Hawaii wants to leave Canadians in the cold
State targets off-island rental property investors in grab for cash; new law would ignore digital age and turn back clock on free trade deal
by Adam J. Leamy, Vancouver Sun April 2, 2012 (excerpt)
…The Hawaii state legislature has taken dead aim at NAFTA and the provisions it requires of the state, and the protections it affords Canadians who make cross-border investments in vacation rental properties….
Four bills are advancing through the Hawaii legislature that target off-island, i.e., Canadian, owners of vacation rental properties. Senate bills (SB2078, SB2089) and House bills (HB1706, HB1707) require off-island owners of vacation rental properties to turn over the management of their rental property to some form of on-island licensed real estate broker or salesperson, managing agent, rental agent, or condominium hotel operator. Curiously, local, on-island owners of vacation rental properties are exempted from the bills and their provisions.

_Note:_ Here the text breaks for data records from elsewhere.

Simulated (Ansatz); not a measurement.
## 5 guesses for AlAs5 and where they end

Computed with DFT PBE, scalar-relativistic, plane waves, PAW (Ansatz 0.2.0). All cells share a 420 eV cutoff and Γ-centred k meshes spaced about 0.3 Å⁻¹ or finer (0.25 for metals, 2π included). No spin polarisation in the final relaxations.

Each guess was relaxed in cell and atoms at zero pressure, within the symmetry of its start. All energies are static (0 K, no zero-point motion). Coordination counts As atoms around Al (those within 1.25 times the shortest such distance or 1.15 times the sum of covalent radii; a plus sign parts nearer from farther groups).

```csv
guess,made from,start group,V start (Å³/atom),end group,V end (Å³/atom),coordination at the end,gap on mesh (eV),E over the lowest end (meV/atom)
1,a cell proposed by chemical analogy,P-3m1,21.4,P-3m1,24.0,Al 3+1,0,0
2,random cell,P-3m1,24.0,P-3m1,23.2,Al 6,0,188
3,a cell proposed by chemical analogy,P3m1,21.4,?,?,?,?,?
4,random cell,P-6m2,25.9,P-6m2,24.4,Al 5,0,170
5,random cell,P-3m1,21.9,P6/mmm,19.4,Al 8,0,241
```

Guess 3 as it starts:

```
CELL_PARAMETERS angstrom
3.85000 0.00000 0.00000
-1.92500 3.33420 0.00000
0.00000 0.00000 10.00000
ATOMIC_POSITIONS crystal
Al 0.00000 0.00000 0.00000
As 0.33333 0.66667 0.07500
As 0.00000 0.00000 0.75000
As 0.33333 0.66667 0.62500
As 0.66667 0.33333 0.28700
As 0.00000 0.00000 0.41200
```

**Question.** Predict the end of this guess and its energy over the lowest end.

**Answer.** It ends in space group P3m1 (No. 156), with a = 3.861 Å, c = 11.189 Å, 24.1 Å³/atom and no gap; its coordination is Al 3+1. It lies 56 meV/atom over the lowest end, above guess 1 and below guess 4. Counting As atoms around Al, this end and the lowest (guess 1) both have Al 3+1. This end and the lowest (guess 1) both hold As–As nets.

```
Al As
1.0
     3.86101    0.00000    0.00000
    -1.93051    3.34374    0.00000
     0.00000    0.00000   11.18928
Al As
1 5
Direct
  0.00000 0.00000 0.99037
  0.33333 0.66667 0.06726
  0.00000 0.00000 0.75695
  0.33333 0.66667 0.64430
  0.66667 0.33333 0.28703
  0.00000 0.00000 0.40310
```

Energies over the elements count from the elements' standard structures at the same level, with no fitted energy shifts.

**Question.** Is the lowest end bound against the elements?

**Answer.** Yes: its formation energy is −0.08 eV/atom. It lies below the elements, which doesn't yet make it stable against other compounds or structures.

Legislators say the measures ensure tax compliance, but the only evidence of non-compliance is anecdotal, and provided by the above-noted licensed real estate brokers or salespersons, managing agents, rental agents, or condominium hotel operators. The state has no data to suggest this is the case, and in a classic case of "legislate first, get facts later," says it will under-take to find out.
Legislators say the measures enhance consumer protection, but the only evidence on that front is again anecdotal, and again courtesy of the same group of usual suspects who stand to gain when the state grants them a monopoly to rent out all privately owned vacation condos.
And what a monopoly it will be. Testimony on these bills has revealed that the commissions Hawaii property management firms charge to proper-ties under their "care" can be 30, 40, and 50 per cent, with all manner of hidden costs and property abuses. It's hard to see how those commissions will decline, or how quality and service will increase once a state-legislated monopoly is in place.
An exemption has been proposed for "non-residents," i.e., Canadian cross-border investors, but it has been so error-ridden, it beggars belief that it's intended to be effective, or survive. Moreover, it would only be accessible to Canadian investors if they subscribed to some additional process that the state has yet to identify.
But such an exemption, for Canadians, is a non-starter anyway. The North American Free Trade Agreement (NAFTA) did away with all this, through the "national treatment" protection to cross-border investors. As NAFTA specifies, under Article 1102, "Each Party shall accord to investors of another Party treatment no less favourable than that it accords, in like circumstances, to its own investors, and investments of its own investors, with respect to the establishment, acquisition, expansion, management, conduct, operation, and sale or other disposition of investments."
NAFTA goes even further: "The treatment accorded by a Party means, with respect to a state or province, treatment no less favourable than the most favourable treatment accorded, in like circumstances, by that state or province to investors, and to investments of investors, of the Party of which it forms a part."…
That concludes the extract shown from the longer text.